A digital platform that aims to become a one-stop-shop for the agricultural industry across Latin America has had its expansion plans approved by new investors.
Based in Rosario, Argentina, Agrofy is set to launch in Brazil later this year and the rest of the region in 2019, co-founder and chairman Alejandro Larosa told Agri Investor. He and Maximiliano Landrein started the business two years ago after selling FYO.com, their first start-up and one of LatAm’s main online grain brokerages, to Cresud, the region’s largest farming group.
Agrofy has received backing from a list of blue-chip names in the industry that extends beyond the region, having closed a $6 million Series A funding round that includes the corporate venture capital teams of Bunge and Syngenta as well as support from Endeavor Catalyst, a pan-LatAm tech accelerator.
The funding round, led by Brazilian VC Sao Paulo Ventures, also included equity tickets from existing investor Cresud and high-net-worth individuals. The company has raised $10 million since launch.

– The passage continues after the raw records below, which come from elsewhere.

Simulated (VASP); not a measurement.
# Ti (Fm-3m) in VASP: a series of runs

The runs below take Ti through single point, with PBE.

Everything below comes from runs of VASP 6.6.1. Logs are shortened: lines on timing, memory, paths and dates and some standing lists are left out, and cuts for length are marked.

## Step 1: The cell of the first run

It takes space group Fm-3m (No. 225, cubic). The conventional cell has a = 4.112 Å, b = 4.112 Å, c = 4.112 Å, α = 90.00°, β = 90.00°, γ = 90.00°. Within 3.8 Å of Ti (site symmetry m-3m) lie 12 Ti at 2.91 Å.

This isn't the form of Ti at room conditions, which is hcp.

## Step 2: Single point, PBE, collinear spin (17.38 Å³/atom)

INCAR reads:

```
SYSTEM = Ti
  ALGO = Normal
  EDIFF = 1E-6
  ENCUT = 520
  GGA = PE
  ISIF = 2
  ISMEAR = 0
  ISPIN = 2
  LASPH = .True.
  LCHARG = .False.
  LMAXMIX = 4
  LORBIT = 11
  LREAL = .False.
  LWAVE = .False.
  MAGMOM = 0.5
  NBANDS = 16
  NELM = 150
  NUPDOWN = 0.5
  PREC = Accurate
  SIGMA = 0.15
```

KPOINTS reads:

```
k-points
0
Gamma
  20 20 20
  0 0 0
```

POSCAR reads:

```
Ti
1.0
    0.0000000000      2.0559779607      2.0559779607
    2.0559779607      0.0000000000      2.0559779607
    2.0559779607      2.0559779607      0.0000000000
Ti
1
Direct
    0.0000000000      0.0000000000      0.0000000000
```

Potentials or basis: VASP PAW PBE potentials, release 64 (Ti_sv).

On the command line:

It has vast ambitions. “There is still no consolidated online marketplace for agribusiness worldwide. There is no leader in LatAM, no leader in the US, no leader in Europe,” Larosa said.
‘Very scalable’
He explained that the platform lists all the products and services that a farmer of any size might need for their business, from inputs and machinery to insurance and credit. That also includes farmland.
“When we started with this value proposition we found out that most companies don’t know how to do e-commerce,” Larosa said. “So we launched a solution that can put all their products online, help them to generate traffic, turn traffic into leads and then into transactions.”
The business is very scalable, he argued, because the same platform can be deployed “everywhere we go,” meaning Agrofy need only mobilize one team of developers based in Rosario.
He explained that the website was often used by farmers as a comparison tool, helping them figure out what products and services are on offer beyond their immediate region. “They can use the internet to have a national vision of who’s the best supplier for each product.”
That is especially true of small- and medium-sized operations, he added, even though the platform also caters for farmers of the larger kind. “These guys simply have a smaller negotiation capacity.”